It's difficult to defend a liberal arts degree in our current economy. I'm from a fairly blue-collar background, that rejects the idea of an education for sake of well-being, or studying something that can't get you a comfy career. (This is my backbone on the subject if anyone has the time...http://publicnoises.blogspot.com/2009/05/david-foster-wallace-kenyon.html)

So it's with this opposition that I begin a focus on stories, authors, narrative plot lines, completely immersed in the stuff, with little to no opinions on the evolving world around me. I know about forming characters, not processes like global warming. I believe it's happening, but I couldn't give an educated response as to why...something about greenhouse gasses...C02...Hummer's are bad...Al Gore is our real life Captain Planet...and when we all put our power rings in the circle, mine is ignorance. (for anyone who lost me this involves a cartoon from the 90's that I was very invested in--->http://www.youtube.com/watch?v=vpXM9bj-WPU)---anywho, the point I'm struggling to arrive at is that I've recently encounter this thing "science" (witchcraft?) in a peculiar way.

Last semester, I went to a University event where the author Richard Power's gave a lecture on the incorpaoration of fact into fiction. The guy had an engineering degree from the University of Illinois, and I think another degree from Massachusetts (witchcraft), was thoroughly educated to pursue a mechanical engineering career, but instead was a world renowned fiction author.

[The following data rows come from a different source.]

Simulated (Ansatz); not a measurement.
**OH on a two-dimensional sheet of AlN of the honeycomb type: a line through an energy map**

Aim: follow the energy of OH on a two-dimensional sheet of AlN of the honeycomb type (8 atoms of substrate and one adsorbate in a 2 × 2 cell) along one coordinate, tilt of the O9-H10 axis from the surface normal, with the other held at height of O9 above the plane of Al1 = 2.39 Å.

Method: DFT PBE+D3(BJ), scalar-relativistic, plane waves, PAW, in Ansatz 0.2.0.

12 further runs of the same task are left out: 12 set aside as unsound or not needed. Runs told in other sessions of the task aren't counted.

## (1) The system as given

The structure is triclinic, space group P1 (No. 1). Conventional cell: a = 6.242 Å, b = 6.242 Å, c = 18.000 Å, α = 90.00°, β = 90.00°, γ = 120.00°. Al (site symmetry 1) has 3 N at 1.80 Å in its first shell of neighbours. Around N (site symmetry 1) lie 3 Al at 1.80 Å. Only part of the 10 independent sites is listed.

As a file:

He described the incorporation between the two, as this kinetic romance of two very different things. Art vs Math. Paint vs Pi, (took me forever to come up with that)-just the general incorporation of technical language, usually in a descriptive manner, into a fictional piece of writing. I don't know why this had the impact on me that it did, I had always liked certain authors that that kind of thing, like Chuck Pahlniuk or David Foster Wallace, but I didn't really realize that it was that part of their work I was responding to.

I know this strays from the other responses, and I hope it's accepted warmly. I had a hard time thinking of something good, so instead I seemed to have articulated on something bad, but a lot of people make a great living that way.

1 comment:

  1. I'm so glad somebody got fiction into the house (as well as David Foster Wallace.

    Sure, it's easy to see facts ---> fiction, but with M. Latour, I'd suggest that it goes the other way as often. The facts we seek may be determined by our stories.

    The Titanic was in a novel 15 years before they made it into a ship (and it drowned poor Lenny DiCaprio).